Asteroids are more than hunks of rocks floating in space. They are hunks of rocks that could potentially hold tons of useful minerals.
A company named Planetary Resources officially announced its plans to mine asteroids with unmanned spacecraft earlier this week. In a webcast announcement made on Tuesday, the company detailed its plans to launch a telescope within a few years to pick out potential mineral honeypots floating in space to be remotely mined.
It might sound an as farfetched as a moon colony, but the project has already garnered support from high profile investors such as Google co-founder Larry Page and filmmaker James Cameron.
Why, you ask?
Space mining could yield another source of Platinum-group of metals (ruthenium, rhodium, palladium, osmium, iridium, and platinum) that are important materials used in computers, electronics, and automobiles. These metals can be found planet-side, but Planetary Resources says that they could be found in much greater concentrations and more easily in space rocks than in the Earth’s crust.

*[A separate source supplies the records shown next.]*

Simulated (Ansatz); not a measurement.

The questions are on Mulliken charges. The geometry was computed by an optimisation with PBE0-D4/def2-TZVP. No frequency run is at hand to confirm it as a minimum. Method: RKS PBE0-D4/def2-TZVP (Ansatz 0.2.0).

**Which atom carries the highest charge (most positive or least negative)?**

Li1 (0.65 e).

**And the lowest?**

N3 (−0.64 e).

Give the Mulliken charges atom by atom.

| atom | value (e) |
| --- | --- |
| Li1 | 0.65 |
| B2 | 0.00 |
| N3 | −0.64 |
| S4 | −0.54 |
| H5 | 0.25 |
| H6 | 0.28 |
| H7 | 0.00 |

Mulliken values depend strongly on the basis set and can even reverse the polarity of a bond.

Like anything else involving space-travel, there will be many hurdles to overcome and steps before they can start mining an actual asteroid. First, Planetary Resources will launch its prospecting spacecraft, the Arkyd-100 Series, within the next 18 to 24 months. The exploratory satellite will orbit around Earth, picking out potential targets for resource extraction out of the approximately 9,000 known near-Earth asteroids.
After the prospecting phase, which itself will take a couple of years, Planetary Resources says it will begin excavations with swarms of its Arkyd-300 Series spacecraft. But the company says there are too many variables to give a firm timeline on when the extraction phase would begin.
Beyond providing Earth’s population with a “sustainable source” of precious metals, the project could help future space exploration. According to the company, these asteroid extraction sites could be used as watering and refueling way-stations for deep-space exploration.
“Accessing a water-rich asteroid will greatly enable the large-scale exploration of the solar system,” said Eric Anderson, Co-Founder and Co-Chairman of Planetary Resources in a release. “In addition to supporting life, water will also be separated into oxygen and hydrogen for breathable air and rocket propellant.”